Councillors were supportive of embedding those restrictions on cannabis shops into the zoning bylaws.

Director of planning Tracy Corbett also told councillors the bylaw needed changes to address “micro cultivation” and “micro production” facilities, which are now legal.  In the new bylaw, the distinction between cultivation and production is that cultivation is strictly the growing of the marijuana plants, and production can mean “cultivation, production, processing, storage, distribution, or analytical testing and research of cannabis and cannabis products.”

Micro cultivation would be allowed in the rural residential zone (RR 2), in enclosed buildings, and on ALR land. Micro production would be restricted to industrial zones.

“In all of our regulations beyond cultivation in the ALR they’re [required to be] in enclosed buildings, and instead of trying to regulate this for much larger setbacks, I’ve put in that they had to do odour control – that’s the main issue,” Corbett told councillors, adding that the Agricultural Land Commission already has very strict regulations for cannabis on ALR properties and Sechelt would “just abide by those regulations.”

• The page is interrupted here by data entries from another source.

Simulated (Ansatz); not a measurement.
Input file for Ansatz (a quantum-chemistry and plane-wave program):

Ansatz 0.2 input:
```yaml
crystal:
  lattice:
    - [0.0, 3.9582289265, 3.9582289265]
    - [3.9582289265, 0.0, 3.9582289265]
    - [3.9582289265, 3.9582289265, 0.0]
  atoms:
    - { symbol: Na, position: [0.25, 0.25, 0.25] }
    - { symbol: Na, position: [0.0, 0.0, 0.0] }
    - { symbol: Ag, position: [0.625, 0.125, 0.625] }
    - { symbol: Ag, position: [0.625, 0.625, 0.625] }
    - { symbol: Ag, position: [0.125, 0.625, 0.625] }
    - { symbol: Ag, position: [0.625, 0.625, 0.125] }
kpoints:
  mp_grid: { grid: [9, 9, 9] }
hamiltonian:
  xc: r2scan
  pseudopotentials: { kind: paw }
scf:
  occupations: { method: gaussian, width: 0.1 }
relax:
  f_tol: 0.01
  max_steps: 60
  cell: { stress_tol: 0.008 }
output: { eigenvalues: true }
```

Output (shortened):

The proposed setback requirements for facilities that fall under the micro production or cultivation rules would allow them to be 50 metres from residential zoned properties instead of the 100 metres required for a regular cannabis growing facility.

Coun. Matt McLean said he’d like to see the 50-metre buffer applied across the board “to enable more properties to be a cannabis production facility.”

“I’d like to welcome these businesses into our community with proper regulation and I don’t see any reason to limit it more than needed,” McLean told council before introducing a motion to have a consistent 50-metre buffer in all cases. “One hundred metres is quite a large space, so if you’re looking at putting quite a large facility [on a lot] and putting another 100 metres around that, you’re essentially prohibiting any of these facilities. So make it a little more feasible by reducing it to 50 metres, which I think is a reasonable distance.”

Coun. Alton Toth said he could not support a smaller buffer for larger facilities. “It’s only prohibiting them if they abut a residential zone… There’s no way I’d want a big industrial operation anywhere near my neighbourhood.”

Coun. Brenda Rowe agreed. “This whole entire cannabis discussion is going to be long, ongoing and challenging for lots of our community members. I think 100 metres would be totally appropriate when it butts up to a residential zone.”

Councillors rejected McLean’s proposed change and the bylaw amendments passed first reading as drafted. Coun. Tom Lamb withdrew from the discussion over a potential conflict because the regulations could impact a property he owns.

A date for the public hearing on the bylaw amendments is still to be set.